System Attributes Questionnaire and Recommendations

To help us support you as efficiently as possible, we would like you to provide the following information about your system. This article also gives recommendations and explains our reasons for gathering this data.

Application servers / virtual machines (VMs)

The specifications of your application machines—and the number of machines in your instance—determine your system's overall throughput. Our recommendations for these specifications depend on your anticipated use of Hyperscience.

The application machines also serve the Hyperscience application to users at your organization.

Number of application machines
Application machine CPUs
Application machine RAM
Application machine OS
Is SSL enabled on the load balancer?

Sharing these specifications allows us to estimate your system's potential throughput and troubleshoot reduced performance. It also helps us determine reasons for changes in the application's responsiveness.

Trainer servers / VMs

The Hyperscience solution relies on the training of models that identify and transcribe data, as well as classify the documents that you ingest into the application. This training occurs in your trainer machines.

The specifications of these machines determine how quickly your models can be trained, particularly if you are processing Semi-structured documents. Our sizing recommendations depend on the type and volume of documents you plan on processing through Hyperscience.

Number of trainer machines
Trainer machine CPUs
Trainer server RAM
Trainer server OS

When you share these specifications with Hyperscience, we can compare your trainer's potential performance with the actual speed of your training tasks.

Database

The application database stores all extracted submission data, which the models use to increase the automation of submission processing.

Specifications

Like the specifications for application and trainer machines, our recommendations for your database specification are based on your required system throughput.

Number of database machines
Database machine CPUs
Database instance RAM
Database machine OS
DBMS Edition (e.g., MS Standard, MS Enterprise)
Database server patch version
Do you have a lower/non-production environment? If so, what are its specifications (e.g., number and type of servers / VMs (physical servers or private cloud), clustering, networking details, etc.)?

Sharing the specifications of your database machines helps us estimate your system's potential throughput. It also helps us troubleshoot issues where the system isn't making full use of the machines' available space.

Database maintenance

Your answers to these questions let us know what troubleshooting tools are available to us. They also help us anticipate the overall health of your database.

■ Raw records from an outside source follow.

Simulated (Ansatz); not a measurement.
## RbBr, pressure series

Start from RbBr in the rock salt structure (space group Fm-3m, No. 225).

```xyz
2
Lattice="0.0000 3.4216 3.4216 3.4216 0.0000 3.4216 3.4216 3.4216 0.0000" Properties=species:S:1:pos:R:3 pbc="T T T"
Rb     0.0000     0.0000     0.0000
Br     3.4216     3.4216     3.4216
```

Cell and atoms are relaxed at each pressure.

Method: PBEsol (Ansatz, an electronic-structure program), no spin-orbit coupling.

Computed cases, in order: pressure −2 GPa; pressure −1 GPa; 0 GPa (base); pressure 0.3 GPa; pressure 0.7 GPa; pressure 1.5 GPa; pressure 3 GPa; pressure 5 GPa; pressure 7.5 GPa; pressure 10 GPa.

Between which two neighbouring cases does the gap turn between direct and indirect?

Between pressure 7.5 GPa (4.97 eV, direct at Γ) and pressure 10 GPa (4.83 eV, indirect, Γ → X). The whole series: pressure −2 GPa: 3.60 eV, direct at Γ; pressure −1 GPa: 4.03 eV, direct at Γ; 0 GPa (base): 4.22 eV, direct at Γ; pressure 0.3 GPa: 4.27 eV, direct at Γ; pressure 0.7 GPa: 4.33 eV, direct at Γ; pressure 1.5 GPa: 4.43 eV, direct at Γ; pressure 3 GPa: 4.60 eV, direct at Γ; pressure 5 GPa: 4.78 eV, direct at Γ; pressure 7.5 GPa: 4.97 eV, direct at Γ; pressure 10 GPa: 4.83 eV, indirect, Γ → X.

Is there a database-monitoring tool in use, either internal or external (e.g., SolarWinds Database Performance Analyzer, Datadog Database Monitoring, Percona, etc.)?
Is database maintenance completed regularly (e.g., index rebuilds, DBCCs)? If so, how frequently?
Database maintenance is used to keep the database clean and well organized, which enhances performance and prevents losses in functionality. We recommend scheduling and running database maintenance on regular intervals. For example, index rebuilds, database consistency checks, and updates should be configured and scheduled.

Backups and security

Your responses to these questions allow us to determine the data-recovery options available in the event of a disaster or security threat.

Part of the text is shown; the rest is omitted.